Question: In India they have an ancient spiritual tradition of feeding mendicants. Here, it seems to me a renunciant could easily starve. Do you agree?Sri Chinmoy: To be a mendicant is not a crime. The mendicant is praying and, in his own way, trying to get joy from his life. He is not committing theft or doing anything undivine. So if people in ancient India were supplying him with morsels of food, they were doing absolutely the right thing.
In the west, we have the feeling: "If I make ends meet by the sweat of my brow, why should this fellow remain lethargic and wallow in the pleasures of idleness?" So here, unfortunately, non-acceptance of the outer life, or renunciation, is misunderstood. If people do not pay attention to earthly life or do not accept earthly life as such, they become objects of ruthless ridicule. Again, if someone with a wife and children all of a sudden wants to give up his responsibilities and leave his family in the lurch, then he is making a most serious type of mistake.
But what the fakirs and monks are doing in many parts of India is not wrong. If they are devoting themselves to God, if they want only to pray and meditate, then I feel they should be given the utmost opportunity to fulfil their inner life. If we are wise and spiritually evolved, then we should only feel oneness with them and say, "We have entered into earthly bondage and now we cannot get out. These people who were able to give up everything and escape from earthly bondage should be our ideals and idols."

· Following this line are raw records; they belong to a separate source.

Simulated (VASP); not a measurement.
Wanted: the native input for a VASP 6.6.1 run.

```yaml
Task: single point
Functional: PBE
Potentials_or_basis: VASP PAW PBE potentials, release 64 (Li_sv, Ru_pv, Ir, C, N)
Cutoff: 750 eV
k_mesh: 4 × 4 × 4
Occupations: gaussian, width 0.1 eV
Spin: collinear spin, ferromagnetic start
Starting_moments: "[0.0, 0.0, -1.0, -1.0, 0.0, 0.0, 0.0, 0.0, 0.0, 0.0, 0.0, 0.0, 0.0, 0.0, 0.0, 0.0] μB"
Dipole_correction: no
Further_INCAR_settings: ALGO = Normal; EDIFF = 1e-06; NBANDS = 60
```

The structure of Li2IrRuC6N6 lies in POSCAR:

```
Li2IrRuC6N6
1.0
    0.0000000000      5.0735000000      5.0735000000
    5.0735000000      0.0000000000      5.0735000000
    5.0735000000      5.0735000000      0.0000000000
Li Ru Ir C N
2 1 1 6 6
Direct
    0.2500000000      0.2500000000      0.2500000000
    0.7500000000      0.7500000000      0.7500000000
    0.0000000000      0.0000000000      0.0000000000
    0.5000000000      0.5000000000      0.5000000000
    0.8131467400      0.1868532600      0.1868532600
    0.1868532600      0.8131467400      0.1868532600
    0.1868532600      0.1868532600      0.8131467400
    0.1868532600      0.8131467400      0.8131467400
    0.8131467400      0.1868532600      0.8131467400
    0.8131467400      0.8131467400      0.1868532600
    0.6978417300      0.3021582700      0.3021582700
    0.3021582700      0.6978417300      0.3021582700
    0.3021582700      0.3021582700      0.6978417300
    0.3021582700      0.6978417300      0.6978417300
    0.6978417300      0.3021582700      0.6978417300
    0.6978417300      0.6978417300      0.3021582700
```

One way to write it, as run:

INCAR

So if we see that some people want to depend only on God to meet their outer needs, then definitely we should help them. We should feel at that time that God Himself is acting in and through us. We are not making them rich, richer, richest. No! We are only helping them meet their basic needs so that they can remain on earth and continue praying and meditating. We should feel that we are serving God in and through them and that it is our bounden duty to help them.